Ink jet printers are becoming much more common as the printer of choice because of their relatively lower cost compared to laser printers and the ability of ink jet printers to produce multi-color images on a variety of media types at reasonable costs per printed sheet. Recent improvements in ink jet printers include improvements in the print heads and the ink cartridges and improved or specialized ink formulations. These improvements have led to improved print quality which results in the ability to produce high quality and/or photographic images. As the use of ink jet printers continues to expand, the ability to produce images on a variety of print media has also expanded. For many applications, the type of print media used in an ink jet printer has little effect on the usefulness of the resulting printed product. However, for specialized applications such as the production of photographic quality images and the printing of images on film, high quality paper and the like, it is important to identify to the printer the media being utilized. Absorbent media such as paper requires shorter drying times and can generally accept more ink per droplet than polymeric films or less absorbent print media. Upon identification of the media, adjustments such as print speed, sheet feed rate, ink droplet size, and the like may be changed to be more compatible with the media.

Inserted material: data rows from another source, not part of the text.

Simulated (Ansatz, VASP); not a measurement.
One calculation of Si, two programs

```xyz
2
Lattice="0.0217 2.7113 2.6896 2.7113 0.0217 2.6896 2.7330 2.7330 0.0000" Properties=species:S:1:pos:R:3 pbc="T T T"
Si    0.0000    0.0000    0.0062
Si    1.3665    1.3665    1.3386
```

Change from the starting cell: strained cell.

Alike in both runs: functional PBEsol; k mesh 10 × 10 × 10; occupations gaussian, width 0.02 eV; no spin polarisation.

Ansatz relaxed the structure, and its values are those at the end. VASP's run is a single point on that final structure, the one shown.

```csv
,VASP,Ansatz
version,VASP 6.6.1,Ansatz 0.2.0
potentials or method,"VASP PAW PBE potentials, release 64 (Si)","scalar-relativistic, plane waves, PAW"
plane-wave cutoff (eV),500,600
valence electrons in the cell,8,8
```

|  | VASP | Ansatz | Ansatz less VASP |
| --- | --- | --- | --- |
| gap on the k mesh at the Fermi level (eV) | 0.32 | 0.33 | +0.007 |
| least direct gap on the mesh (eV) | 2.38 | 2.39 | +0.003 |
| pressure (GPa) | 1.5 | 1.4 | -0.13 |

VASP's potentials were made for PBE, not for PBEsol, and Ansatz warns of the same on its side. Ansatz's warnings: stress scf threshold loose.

Media sensors have been used for detecting the presence and type of media in a printer. Despite such descriptions, there remains a need for a device or apparatus which can reliably maintain a media sensor in a proper orientation with respect to the print media plane regardless of the media thickness, amount or type used in the printer.
With regard to the foregoing and other objects, the invention provides a media sensor adjustment device for maintaining a media sensor in a preselected orientation with respect to print media prior to feeding the print media to a printing position within the printer. The adjustment device includes frame members, a media sensor housing attached to the frame members for holding a media sensor adjacent to a media surface, and means for maintaining the sensor housing in a substantially fixed orientation relative to a media surface so as to maintain an optical surface of the media sensor substantially perpendicular to an optical path extending from the surface of the sensor to a plane defined by the media surface.
In another aspect, the invention provides an inkjet printer including a printer carriage area containing a carriage, printheads and ink cartridges attached to the carriage and means for moving and activating the printheads for printing on print media. A media support is provided adjacent the printer carriage area for containing a media web, the media web having a media surface defining a media plane. An optical media sensor adjustment device is attached adjacent the media support. The adjustment device includes frame members, a media sensor housing attached to the flame members for holding a media sensor adjacent the media web and for maintaining the sensor housing in a substantially fixed orientation relative to the media surface so as to maintain an optical surface of the media sensor substantially perpendicular to an optical path extending from the surface of the sensor to a plane define by the media surface.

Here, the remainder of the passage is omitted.